Signature: _________________________
• This exam contains 6 questions, totaling 100 points.
• You must complete the exam within the allotted time.
• Please answer on Gradescope (D5GKRX).
• Be concise in your answers.
Question 1. (18 points) Macro Questions.
A) → Briefly explain why Rollup systems store all transactions on-chain? What would happen if transaction data were lost and there was no backup elsewhere?
B) → Consider the following Solidity code:
pragma solidity ^0.8.0;
contract ERC20 is IERC20 {
mapping(address => uint256) private _balances;
event Transfer(address indexed from, address indexed to, uint256 value); function _transfer(address sender, address recipient, uint256 amount) { emit Transfer(sender, recipient, amount);
}}
Suppose this code is deployed in two contracts: one at address X and another at address Y. Which of the following options can read the state of _balances in contract X? Circle the correct answer(s) (one or more).

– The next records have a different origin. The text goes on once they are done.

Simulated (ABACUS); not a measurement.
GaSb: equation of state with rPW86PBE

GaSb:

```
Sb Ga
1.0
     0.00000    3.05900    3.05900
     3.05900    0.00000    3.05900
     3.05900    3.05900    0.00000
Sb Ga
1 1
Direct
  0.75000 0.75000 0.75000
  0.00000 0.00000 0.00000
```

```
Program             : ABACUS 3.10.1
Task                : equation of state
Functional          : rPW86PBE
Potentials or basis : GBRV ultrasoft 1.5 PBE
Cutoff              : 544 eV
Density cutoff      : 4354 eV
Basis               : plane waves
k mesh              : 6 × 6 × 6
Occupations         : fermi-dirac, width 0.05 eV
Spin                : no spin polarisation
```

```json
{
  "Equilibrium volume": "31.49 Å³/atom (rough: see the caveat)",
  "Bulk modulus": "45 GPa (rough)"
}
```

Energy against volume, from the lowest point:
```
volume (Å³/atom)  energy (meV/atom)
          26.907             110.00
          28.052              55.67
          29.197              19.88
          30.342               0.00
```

A Code inside the _transfer() function in contract ERC20 at address X
B Code inside the _transfer() function in contract ERC20 at address Y
C An end user using etherscan.io
C) → Continuing from the previous question, which of the following options can read the emitted log entry Transfer when the function _transfer() is invoked? Please circle the correct answer.
A Code in a getBalance() function defined in the ERC20 contract at address X
B Code in a getBalance() function defined in the ERC20 contract at address Y
C An end user using etherscan.io
D) → When two Ethereum transactions tx1 and tx2 are submitted simultaneously, setting the maxPriorityFee of tx1 to y and that of tx2 to 2y, must tx2 be executed before tx1 on-chain? Provide your answer and reasoning. You may assume that both tx1 and tx2 have maxFee greater than baseFee + maxPriorityFee.
E) → Alice wants to buy a car from dealer Bob. She sends 1 Bitcoin to Bob’s Bitcoin address. Bob waits for a transaction where: 1) an input comes from Alice’s address, and 2) one of the outputs is a UTXO bound to Bob’s address worth 1 BTC. As soon as Bob sees this transaction on the Bitcoin blockchain, he gives Alice the keys, and Alice drives away with the car. Is this safe? Can Alice get the car for free? If so, explain how. If not, explain what Bob should do to ensure he gets paid.
F) → Alice owns a brand-new Tesla model Y. Can she currently use it as collateral to take out a loan on the Compound system (without selling it)? If yes, explain how. If not, explain why not.
Question 2. (20 points) Byzantine broadcast.
Suppose there are n parties, with n > 3, and one party is designated as the sender. The sender has a bit b ∈ {0,1}. A broadcast protocol involves parties sending messages to each other, and eventually every party outputs some bit bi, where i can be 1,...,n or 0.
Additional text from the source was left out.